I have been trying to decide whether or not to leave the Democratic Party formally. I am going to vote Green for President in November but I am still attached to the mid-century idea of the Democratic Party as the party of the working class.

I regret I cannot be a loyal Democrat — the allegedly realistic option in the United States after the suppression of the Left — but that Political Compass Test says even the most liberal Democrats are quite far away from me on many points. They are “tolerant” like me but they are a capitalist party and apparently I do not have the capitalist attitude at all — I am socialist and anarchist, even more than I realize or acknowledge.

I see ever more clearly how I take after my grandmother and great-aunt, the Socialists (who knew and argued with Emma Goldman), and my great-uncle, the Wobbly. Reading about the IWW once again I note that its internal arguments are the ones I have with myself. Perhaps I am it or it is me.

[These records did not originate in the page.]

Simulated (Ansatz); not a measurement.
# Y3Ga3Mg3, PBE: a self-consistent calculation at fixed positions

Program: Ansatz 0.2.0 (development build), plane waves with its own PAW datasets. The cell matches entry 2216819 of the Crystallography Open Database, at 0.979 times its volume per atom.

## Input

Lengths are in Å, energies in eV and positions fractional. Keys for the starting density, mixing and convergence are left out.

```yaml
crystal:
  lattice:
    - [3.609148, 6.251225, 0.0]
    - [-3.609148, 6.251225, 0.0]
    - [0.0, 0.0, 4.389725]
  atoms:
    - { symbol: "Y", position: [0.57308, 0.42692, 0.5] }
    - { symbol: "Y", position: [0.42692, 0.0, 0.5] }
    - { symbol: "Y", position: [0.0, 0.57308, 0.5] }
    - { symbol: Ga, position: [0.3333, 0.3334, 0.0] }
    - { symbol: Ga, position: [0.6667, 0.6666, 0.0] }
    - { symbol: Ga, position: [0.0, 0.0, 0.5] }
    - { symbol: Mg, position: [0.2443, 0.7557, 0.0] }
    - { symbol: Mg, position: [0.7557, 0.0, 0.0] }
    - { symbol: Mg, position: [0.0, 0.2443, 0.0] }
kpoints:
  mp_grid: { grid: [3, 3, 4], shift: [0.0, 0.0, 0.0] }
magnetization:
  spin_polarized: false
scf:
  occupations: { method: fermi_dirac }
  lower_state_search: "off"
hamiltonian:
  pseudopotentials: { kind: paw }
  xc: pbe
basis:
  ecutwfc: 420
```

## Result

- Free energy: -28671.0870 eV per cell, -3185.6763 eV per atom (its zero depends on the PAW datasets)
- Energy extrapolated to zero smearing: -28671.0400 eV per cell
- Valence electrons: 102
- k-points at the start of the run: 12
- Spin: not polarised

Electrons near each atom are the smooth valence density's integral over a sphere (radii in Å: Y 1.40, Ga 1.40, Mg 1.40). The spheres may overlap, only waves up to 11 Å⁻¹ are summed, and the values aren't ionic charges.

Perhaps I was explicitly given it to inherit. When I got my first car Addison and my grandmother were already dead but the car allowed me to go visit my great-aunt on my own for the first time. I did not think of it then, I just went because I wanted to, but it was probably very important to her that I did this. She was at least 94 and may also have supposed it could be the last time she saw me. Perhaps she made sure to offer me the legacy that day.

With her and Addison the usual place to have lunch would have been the Blue Rock, which had been a speakeasy and had bawdy-rooms upstairs in the early twentieth century but was respectable now. We could not go, she said, because she had been the day before, so we went elsewhere.

What she had to say started out: “Don’t tell anyone, but I am still a Socialist.”

Axé.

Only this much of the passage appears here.